Thursday, 17 March 2011

Another 48 hours: The boy who cried Victory.

When Muammar Gaddafi's son boasted yet again about imminent victory, little did he know how his belicose rhetoric might focus the mind of the UN Security Council members.

He stated that a No Fly Zone would be pointless because his forces would be in control of Benghazi, long before the UN could act to stop him. Two days was all it would take to subdue a city of some million inhabitants.

Not for the first time, talk was of retribution and destruction, of victory within days, over the rats and dogs that stood against his regime.

It's clear that much of this talk was to intimidate disenters within Libya, as much as to impress the outside world, but the world was listening, and we could not stand by and risk slaughter on this scale.

But only two days ago there seemed little chance of agreement on a No Fly Zone, yet tonight, the resolution has been passed and action can be expected soon, thanks in no small part to Gaddafi's own propaganda machine.

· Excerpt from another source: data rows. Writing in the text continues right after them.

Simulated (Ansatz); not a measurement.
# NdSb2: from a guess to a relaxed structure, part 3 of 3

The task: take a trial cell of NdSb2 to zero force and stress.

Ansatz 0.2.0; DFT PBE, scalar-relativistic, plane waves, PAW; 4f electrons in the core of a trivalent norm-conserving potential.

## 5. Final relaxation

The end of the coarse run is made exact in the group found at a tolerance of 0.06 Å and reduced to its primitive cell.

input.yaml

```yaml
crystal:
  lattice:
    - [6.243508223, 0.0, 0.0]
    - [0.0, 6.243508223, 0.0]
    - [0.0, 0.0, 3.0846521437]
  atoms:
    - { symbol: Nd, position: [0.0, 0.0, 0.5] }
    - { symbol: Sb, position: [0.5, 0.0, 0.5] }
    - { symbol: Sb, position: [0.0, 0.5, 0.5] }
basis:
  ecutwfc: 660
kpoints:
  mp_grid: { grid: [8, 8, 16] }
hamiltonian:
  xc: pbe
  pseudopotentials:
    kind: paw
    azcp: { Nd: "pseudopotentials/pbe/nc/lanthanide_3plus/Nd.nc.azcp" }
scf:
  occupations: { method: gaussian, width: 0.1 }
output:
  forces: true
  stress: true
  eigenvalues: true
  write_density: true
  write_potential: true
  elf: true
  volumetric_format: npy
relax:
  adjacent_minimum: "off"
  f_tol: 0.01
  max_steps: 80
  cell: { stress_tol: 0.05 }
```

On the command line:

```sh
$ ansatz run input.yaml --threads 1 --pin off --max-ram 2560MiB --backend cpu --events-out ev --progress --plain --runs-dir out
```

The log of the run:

There are many different ways this situation might develop now.

Will Gaddafi sue for peace straight away, will he try to capture as much ground as possible before calling a ceasefire, or will he retreat into his perceived stronghold and hope to brazen it out?

And what of the UN; is this a turning point?

Can this action be prosecuted quickly and with the absolute minimum loss of life and prove to the world that International co-operation in these matters really is the way forward?

One thing is for sure, the next 48 hours will be very different to the ones that have just passed.

Thursday, 10 March 2011

Libya: Obama, Where Art Thou?

Amid all the talk of No Fly Zones and Criteria for Intervention, the one voice missing, in Europe, at least, is the US President himself.

Now, this may not seem like much, but it shows a lack of understanding that goes a long way to explain America's other disastrous involvements in overseas, and particularly, Muslim, affairs.

While the carnage continues, we have been treated to Hilary Clinton gossiping with a group of women about Royal Weddings, clothes, oh, and Libya.

Just how this appears to the Arab world one can only guess, but to now see Saif Gaddafi baiting the West and gloating at the prospect of more wholesale slaughter of 'his people' shows how emasculating these girly chats by the Secretary of State have been to America's presence, and standing, in this somewhat alien culture.

What part the US President has already played in the political awakening of North Africa, should not be underestimated, either.

Overnight, he transformed America from that bastion of redneck supremacy, the Great Satan, into a modern and compassionate society. The rest of the world suddenly saw a trusted, brown face in the White House.

Democracy, it seemed, could work.

The United States in general, and Barack Obama in particular, cannot be held responsible for the knock on effects of their electoral changes, though, and it is undeniably true that America is wise to distance itself from the situation on the ground as much as possible.

It is also good that some lessons have apparently been learnt from previous involvements, but the real lesson from Iraq, was not that intervention was wrong, but that the mission should have been clear, and followed to completion at the first attempt, when the world, and particularly the Arab world, was behind it.

American troops are unlikely to be deployed in Libya, but a simple No Fly edict is probably already too little and too late. So the best we can hope for is America's blessing and whatever tactical support they can offer to those nations prepared to move against this tyrany.

UN Mandates aside, if there is enough local participation, then successful intervention is eminently feasible. But the US President must agree.